Optimizations

Interior nodes are not assumed to be stored anywhere. The tree structure is determined by the function which computes root-hashes for arbitrary leaf ranges on the fly. The performance of the tree depends highly on the efficiency of this operation. The recursive version of this function (e.g., RFC 9162, Section 2) is slow, affecting significantly state computation and generation of proofs.

Subroots

The above operation can be made iterative by accumulatively hashing together the root-hashes for ranges whose size is a power of two (“subroots”) and can as such be computed efficiently. Subroot computation has significant impact on performance (>500% speedup) while keeping peak memory usage reasonably low (e.g., 200 MiB for a tree with several tens of millions of entries) and linear with respect to tree size.

Note

For, say, comparison purposes, you can disable this feature by passing disable_optimizations=True when initializing the BaseMerkleTree superclass.

Effect of I/O operation

Subroot computation is CPU-bound except for loading leaf hashes to memory. This operation is implementation specific, since it depends on the particular storage backend which the tree operates upon (see _get_leaves in this section). The effect of this operation (usually I/O) can be significant. Take care to implement it in the most efficient way facilitated by your working framework (e.g., bulk fetching the dataset).

Caching

In view of the above technique, subroot computation is the only massively repeated and relatively costly operation. It thus makes sense to apply memoization for ranges whose size exceeds a certain threshold (128 leaves by default). For example, after sufficiently many cache hits (e.g. 2MiB cache memory), proof generation becomes at least 5 times faster for a tree with several tens of million of entries. Practically, a pretty big tree with sufficiently long uptime will respond instantly with negligible penalty in memory usage.
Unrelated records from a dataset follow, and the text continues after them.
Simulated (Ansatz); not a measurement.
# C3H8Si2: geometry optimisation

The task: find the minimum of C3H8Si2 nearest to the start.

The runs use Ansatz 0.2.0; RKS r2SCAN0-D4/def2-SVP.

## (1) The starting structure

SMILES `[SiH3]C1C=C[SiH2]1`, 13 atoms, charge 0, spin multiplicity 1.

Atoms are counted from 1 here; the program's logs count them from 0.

Cache capacity is controlled in bytes via the capacity parameter, which is passed to BaseMerkleTree and defaults to 1GiB (this should be overabundant for any imaginable use case). The minimum size of leaf ranges with cacheable root-hash is controlled via the threshold parameter, which is similarly passed to BaseMerkleTree and defaults to 128.

Note

For, say, comparison purposes, you can disable this feature by passing disable_cache=True when initializing the BaseMerkleTree superclass.